Former Horry County Education Center Principal Jimmy McCullough and current SOAR Academy Principal Gina Sabol joined hands Monday afternoon to cut the ribbon on the new SOAR Academy building on Old Dunn Lane in Conway.

“This school is dedicated to the empowerment of students,” Sabol said. “I am confident this facility will instill a sense of pride and strength.”

The Horry County Board of Education, Horry County Schools Superintendent Rick Maxey, architects Quackenbush Architects + Planners and general contractor H.G. Reynolds were in attendance for the dedication ceremony.

The $17.9 million SOAR Academy was previously known as the HCEC or the alternative school, and its name now stands for “Shine On After Return”.

The 50,000-square-foot building boasts 15 high school classrooms, 14 middle school classrooms and one for elementary school with a dedicated restroom. There are four small group meeting spaces and a multipurpose room for physical education.

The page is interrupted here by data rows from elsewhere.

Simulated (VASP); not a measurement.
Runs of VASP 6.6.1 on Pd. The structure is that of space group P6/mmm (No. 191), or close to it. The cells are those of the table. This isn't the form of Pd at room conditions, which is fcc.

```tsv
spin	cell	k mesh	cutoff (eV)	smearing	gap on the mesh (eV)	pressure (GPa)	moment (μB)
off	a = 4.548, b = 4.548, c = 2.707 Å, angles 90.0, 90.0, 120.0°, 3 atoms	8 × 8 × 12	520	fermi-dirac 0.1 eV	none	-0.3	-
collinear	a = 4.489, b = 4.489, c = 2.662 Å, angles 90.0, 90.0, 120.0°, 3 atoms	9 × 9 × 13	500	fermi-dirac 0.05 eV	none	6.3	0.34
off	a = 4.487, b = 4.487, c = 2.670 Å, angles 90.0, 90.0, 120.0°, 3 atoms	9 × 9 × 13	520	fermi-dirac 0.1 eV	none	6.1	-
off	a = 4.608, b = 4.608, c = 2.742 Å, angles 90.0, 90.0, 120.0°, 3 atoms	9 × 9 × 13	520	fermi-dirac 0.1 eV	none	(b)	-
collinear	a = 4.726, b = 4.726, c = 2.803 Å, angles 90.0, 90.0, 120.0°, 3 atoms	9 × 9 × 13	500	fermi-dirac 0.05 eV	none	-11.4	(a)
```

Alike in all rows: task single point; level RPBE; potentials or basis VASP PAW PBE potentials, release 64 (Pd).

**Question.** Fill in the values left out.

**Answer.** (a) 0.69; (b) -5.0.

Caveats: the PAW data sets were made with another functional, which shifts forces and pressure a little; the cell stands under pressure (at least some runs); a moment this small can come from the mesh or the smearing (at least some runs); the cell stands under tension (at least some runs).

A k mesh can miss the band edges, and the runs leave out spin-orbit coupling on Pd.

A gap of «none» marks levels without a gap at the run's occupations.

The facility, which sits on over 36 acres, also has a dining room, kitchen and administrative suite. The design of the building allows for high schoolers to have one side of the building and middle schoolers to have their space on the other side.

Their Eagle mascot is important to the school’s philosophy, Sabol said.

“Eagles are strong, proud and inspiring,” she said. “[The students] are capable of soaring to new heights.”

McCullough, who has since become the principal of Loris High School, was honored for having the vision for this new facility.

“Thank you to the board for understanding the value of having a place where students can learn and feel safe,” McCullough said as he thanked all those involved in the process of preparing the school for opening. “I was blessed enough to have this dream become a reality.”

Board chairman Ken Richardson said he was honored to have been a part of the school’s creation.

“I am so proud of this place,” Richardson said.

Maxey said that McCullough’s ideas and vision were “revolutionary”.

“[His ideas] will have an impact on the lives of many children,” Maxey said.